My maternal grandmother, Nadia, was, when a teenager, a circus dancer of great renown and beauty. This is her story as she told it to her husband, my grandfather, Henry Lister ‘Hoppy’ Hopkin.

“They came from Odessa, on the Black Sea,” said Nadia, talking of her parents.

Her father Engel Yerasulmsky had been a tailor, and a very good tailor by all accounts, successful enough to make a decent living. But he got into trouble through backing a bill for a friend. When his friend was unable to pay Engel, the guarantor, found himself similarly insolvent. The upshot was that he and his family were exiled to Krasnoyarsk, central Siberia.

This was not as bad as might be have been for it was to this town in Central Siberia that the Czar had sent a large amount of officers – for daring to mutiny – with their families. These good people had realised that they had to do something about their new location and successfully turned it into quite a fashionable venue.

And it was here that Nadieshda Alexandrovna, – Nadia – or Granny Hoppy as I called her, was born, in 1889, as were her eight siblings.

The eldest son, Leon, would become an entertainer in his own right.

Then there was Luba – the eldest daughter would eventual marry an American and live in Hawaii – subsequent to a proposal from Louis Leonowens – the famous son of Anna Harriette Leonowens (see ‘Anne and the King of Siam’ and the musical ‘The King and I’), who she turned down. Lovely Luba was to become a Japanese prisoner in the war and had to endure the worst of the worst. After the war she lived on the east coast of Malaya in Kota Bharu where she had a restaurant which my cousin, Michael, visited in 1953.

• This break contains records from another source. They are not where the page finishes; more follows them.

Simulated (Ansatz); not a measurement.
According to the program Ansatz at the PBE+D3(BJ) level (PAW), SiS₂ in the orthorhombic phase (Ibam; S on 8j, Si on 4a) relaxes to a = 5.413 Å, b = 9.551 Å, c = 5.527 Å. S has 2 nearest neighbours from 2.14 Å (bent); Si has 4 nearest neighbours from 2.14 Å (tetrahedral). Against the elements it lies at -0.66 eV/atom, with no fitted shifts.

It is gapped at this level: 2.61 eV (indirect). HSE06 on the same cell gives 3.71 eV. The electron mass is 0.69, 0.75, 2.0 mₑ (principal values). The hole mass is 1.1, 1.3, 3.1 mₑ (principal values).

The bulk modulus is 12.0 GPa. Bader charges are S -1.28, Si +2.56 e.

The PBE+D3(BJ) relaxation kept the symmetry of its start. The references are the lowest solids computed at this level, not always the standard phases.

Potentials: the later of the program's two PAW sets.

Then another child, then Nadia, then Mischa, then Joseph – later adopted by a family the family befriended on the Trans Siberian Express who fell in love with him – and finally, Sonia – called Sophie – the youngest daughter who was aged only eight when they arrived in Bangkok.

But that’s getting a little ahead of the story.

Father Engel did not want to spend the rest of his life in Krasnoyarsk. So one day hearing of the building of the Trans-Siberian railway and learning that the line would pass though their region on its way to Vladivostoc, he asked those in charge if they were looking for workers. He told them his profession and was immediately offered a job repairing and supplying new clothes for the workers for theirs were rapidly turning into rags.

And when he asked if he would take his family as well they were more than happy to make room for them – all ten of them. In fact those building the railway needed people with many different talents, as at one stage there was a total of 84,000 employed on the line.

But the family little cared about the hard work or the crowded conditions on the train for it meant ….. escape, though at a very slow pace. It meant escape from Siberia, from Russia, and with it a chance to reinvent them, to make their fortune and, best of all, a chance to be free, for Russia was changing. There had been one revolution and who knew what was to come.

Though they did not know it when they boarded the train it was to be the skills of the workers they met who would shape their future. For some of these were circus people who, as they befriended them they were happy to show them various tricks, juggling routines and how to do the exciting Russian dancing with those terpsichorean acrobatics. These were abilities that they could take anywhere in the world.

Eventually, they reached the sea and the port of Vladivostoc.

Though their education was rudimentary they were now very talented and could speak a smattering of half- a dozen languages.

They became famous as ‘The Engel family of Russian Dancers.’

Father Engel called himself Professor Engel, Magician and Illusionist. He would do clever tricks with cards, saw his fair daughters in half, suspend them in mid-air and make them disappear from chests. Many years later I asked Granny, then living in Paddington, about these tricks and how they were done, but she refused to tell me. She seemed slightly bored with this type of show business saying, in her rolling Russian accent, “Don’t be silly, lovely boy. It’s all so very simple.” She never gave anything away. Magician’s daughters keep trade secrets

Wherever they went they were a prodigious success. The girls Nadia, Luba and little Sonia sang English songs as well as dancing, and their quaint accents in which they sang were a tremendous hit with English and American audiences. For quite a while they were with Colonel Frank Fillis’s circus where the girls formed half of the ‘Six English Rosebuds’, though none of the six came from England or anywhere near it!

So that was how the family made their way as strolling players through the Far East via Manila where Nadia learned some Spanish, and India till eventually in 1912 they arrived in Bangkok, Siam.

Here Farther Engel embarked on a new line of business. One that was nearly as good as the stage, e.g. that of running an hotel and restaurant. It also provided music and dancing and gay revelry. The hotel was called the Commercial Hotel and lived up to its name. It was popular and proved a paying proposition. And here as The Engel family, they danced and sang before Indian Maharajahs and Sultans – the Sultan of Johore – always being always closely shepherded by Ma Engel.

And it was to one of these musical evenings, held at the Royal Palace, that the King of Siam, King Vajiravudh, gave the three girls most handsome gifts, gifts of jewellery and bracelets and rings. One of which still survives in within the family, a bracelet of ticles – ancient Thai gold coinage rolled in the shape of a flattened peanut – a bracelet a King gave to a beautiful lady who captivated him by dancing for him in his palace.

In 1916 Nadia married Hoppy and they had two children, Nadia and Mary.

Mary would marry Joseph Bulmer Hepworth, grandson of Joseph Hepworth, another tailor, the founder of Hepworth’s Tailors, now known as NEXT and they would have three children, Joseph, Louise and Carolyne.